Autumn has truly arrived, and it is time to think about what you can do get your finances in shape for the end of the year. You should be building on some of the items from September’s financial checklist, and adding a few more items for the month of October:
If you filed for an extension for your tax return, the reckoning has arrived. Your tax return needs to be filed by October 15 (you should already have what you think you owe in taxes). Continue your efforts to incorporate year-end tax deductions and credits to reduce your tax liability. It is also a good time to start organizing your paperwork. Spend a few minutes each week making sure you have your documents organized so that you are better prepared — and less stressed — come tax time.
2. Rebalance Your Portfolio
Look at your investment portfolio and determine whether you need to rebalance. Your asset allocation may have strayed from what you would like, or it may no longer be meeting your needs. Maybe you have investments that have gone up and might be considered richly valued that you may want to cash out. If you have funds, check to make sure that they are still what you want, and that there isn’t too much overlap between holdings in each fund. Now is a great time to examine your investments, and decide what needs to go. Remember: some investment losses are tax deductible.

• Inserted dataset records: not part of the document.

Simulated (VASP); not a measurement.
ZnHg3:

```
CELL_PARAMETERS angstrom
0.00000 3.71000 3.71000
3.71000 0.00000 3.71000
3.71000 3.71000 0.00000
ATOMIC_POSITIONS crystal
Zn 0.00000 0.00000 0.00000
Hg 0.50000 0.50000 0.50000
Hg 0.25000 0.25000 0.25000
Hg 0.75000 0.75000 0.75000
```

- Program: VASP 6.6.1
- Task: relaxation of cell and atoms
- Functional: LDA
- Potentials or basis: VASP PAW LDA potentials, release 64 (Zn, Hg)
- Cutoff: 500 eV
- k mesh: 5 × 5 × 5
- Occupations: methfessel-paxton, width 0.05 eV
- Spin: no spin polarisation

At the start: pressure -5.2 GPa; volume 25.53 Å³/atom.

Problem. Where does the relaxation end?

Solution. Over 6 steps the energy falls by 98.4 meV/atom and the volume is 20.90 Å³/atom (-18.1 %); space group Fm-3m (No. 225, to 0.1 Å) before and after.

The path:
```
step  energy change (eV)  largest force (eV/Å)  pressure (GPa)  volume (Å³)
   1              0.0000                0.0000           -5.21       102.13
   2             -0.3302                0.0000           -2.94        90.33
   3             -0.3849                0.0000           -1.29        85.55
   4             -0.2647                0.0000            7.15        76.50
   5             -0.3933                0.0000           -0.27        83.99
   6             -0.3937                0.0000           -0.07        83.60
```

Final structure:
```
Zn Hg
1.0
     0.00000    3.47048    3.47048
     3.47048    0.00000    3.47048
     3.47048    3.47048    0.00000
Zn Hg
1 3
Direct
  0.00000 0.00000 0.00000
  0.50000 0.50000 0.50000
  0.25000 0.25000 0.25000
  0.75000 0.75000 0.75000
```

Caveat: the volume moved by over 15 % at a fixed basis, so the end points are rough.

3. Prepare for Open Enrollment
For many companies, now is open enrollment for health plans. Between health care reform and a shift by companies toward more high deductible plan options, you are likely to have a little more reading to do this year. Carefully consider your health insurance needs, and decide whether or not you might need to make changes. Consider dropping some coverage, or adding new coverage. Carefully compare your options, and make sure you understand what you are getting. If you don’t have a high deductible plan paired with a health savings account, you might consider it, since for some it can save a great deal of money in health care costs.
4. Emergency Preparedness
This month, consider your emergency preparedness. Look to your emergency savings account to see whether it has been depleted. If so, create a plan to get it back up to snuff. If you don’t have an emergency savings account, now is a great time to start one up. You should also consider your liquid assets, and whether ready cash is to hand. Also, think about such things a food storage and emergency supplies (batteries, radio, first aid kit, etc.) and decide whether you might begin to acquire supplies. This way, you are ready for unexpected problems.
5. Holiday Planning
It’s a great time to begin planning for the holiday season, if you haven’t already. Consider whether or not you will be entertaining, what gifts you plan to buy, and decorations you will purchase. Try to estimate costs. Begin now to set money aside to pay for holiday spending, so that it is not such a shock to your wallet. Having a good idea of what to expect can prevent you from relying too much on debt this holiday season.